Robots.txt Files
Don’t get me wrong - having a robots.txt file is important for your SEO to make sure Google can properly crawl and index your site. There are many reasons you might not want a page or folder to be indexed.
An error (or many) in robots.txt files can be the main reason you have an SEO problem, though.
Disallowing entire servers is a common practice to combat duplicate content issues when migrating a website, but it will cause whole sites not to get indexed. So, if your recently migrated site is failing to get traffic, check your robots.txt file.
If you see this:
User-agent: *
Disallow: /
You’ve got an overzealous file that’s stopping crawlers from accessing your site entirely. You can fix it with more specific commands in your file, like certain pages, folders or file types:
User-agent: *
Disallow: /folder/copypage1.html
Disallow: /folder/duplicatepages/
Disallow: *.ppt$
If you created the original robots.txt file as a part of your site’s migration, wait until the migration is done before you let bots crawl your website.
Unintentional NoIndex Tags
The meta robots tag is complementary to the robots.txt file. It can sometimes be smart to double up and use the meta robots tag on a disallowed page. The robots.txt file won’t stop search engines from crawling a page it finds from another site’s backlink, but the meta robots tag can.
If you don’t want those pages indexed or crawled, add the meta robots “noindex” tag to pages you desperately don’t want to be indexed. The noindex tag goes in the page’s <head>:
<meta name="robots” content=”noindex”>
There are a lot of reasons to use the meta robots tag to stop a page from getting indexed. But, if your pages aren’t getting crawled, you should check this ASAP. You can find out using the site: search operator in Google.

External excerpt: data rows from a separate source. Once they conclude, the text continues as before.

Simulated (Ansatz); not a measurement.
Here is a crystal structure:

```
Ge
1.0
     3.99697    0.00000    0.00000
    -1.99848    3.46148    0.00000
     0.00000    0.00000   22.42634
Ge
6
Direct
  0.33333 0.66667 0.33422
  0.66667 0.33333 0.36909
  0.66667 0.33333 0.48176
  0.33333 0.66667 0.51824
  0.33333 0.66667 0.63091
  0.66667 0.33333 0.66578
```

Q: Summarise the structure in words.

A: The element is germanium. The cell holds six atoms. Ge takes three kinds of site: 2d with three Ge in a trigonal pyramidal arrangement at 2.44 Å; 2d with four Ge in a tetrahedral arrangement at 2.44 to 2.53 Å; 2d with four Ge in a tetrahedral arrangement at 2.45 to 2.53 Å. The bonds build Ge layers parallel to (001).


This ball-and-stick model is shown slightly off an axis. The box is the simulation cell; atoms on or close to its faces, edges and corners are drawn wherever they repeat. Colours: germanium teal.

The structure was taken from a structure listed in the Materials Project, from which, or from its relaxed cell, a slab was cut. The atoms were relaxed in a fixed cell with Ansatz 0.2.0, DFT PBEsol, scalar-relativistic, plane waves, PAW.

If you have already checked the site: search operator in Google to check your number of indexed pages and it’s way, way fewer than the number of pages you actually have - it’s time for a Site Crawl.
Once you’ve launched a site crawl with an audit tool like WooRank, for example, click on the indexing section. Pages that have been disallowed via the meta robots tags will all be listed here.
In the above example, no issues with meta robots tags were found.
Not Optimizing Redirects
Sometimes, redirects are necessary. It’s a fact of SEO life. 301s (and now 302s) allow you to move pages to new locations and keep those pages’ link juice, authority and ranking power.
It’s important to note that 301s can only help your site’s SEO if you use them in the right way. If you use them incorrectly or set them and forget them, the user experience will deteriorate right alongside your SEO.
There are four ways unoptimized redirects will hurt you:
Redirect Chains
Let’s say you have a page at www.example.com/conversion-rate-optimization that you want to move over to www.example.com/CRO. Sometime later, you decide you want to move it to www.example/com/marketing/CRO.
This is what’s known as a redirect chain. It occurs when a link points to a URL that brings you to another URL that then brings you to another URL (you get the idea). They can happen when you’ve moved a page several times.
Despite the fact that all 3xx redirects pass full link equity, it’s still not wise to pile them on top of each other. Each redirect is going to increase your page load time.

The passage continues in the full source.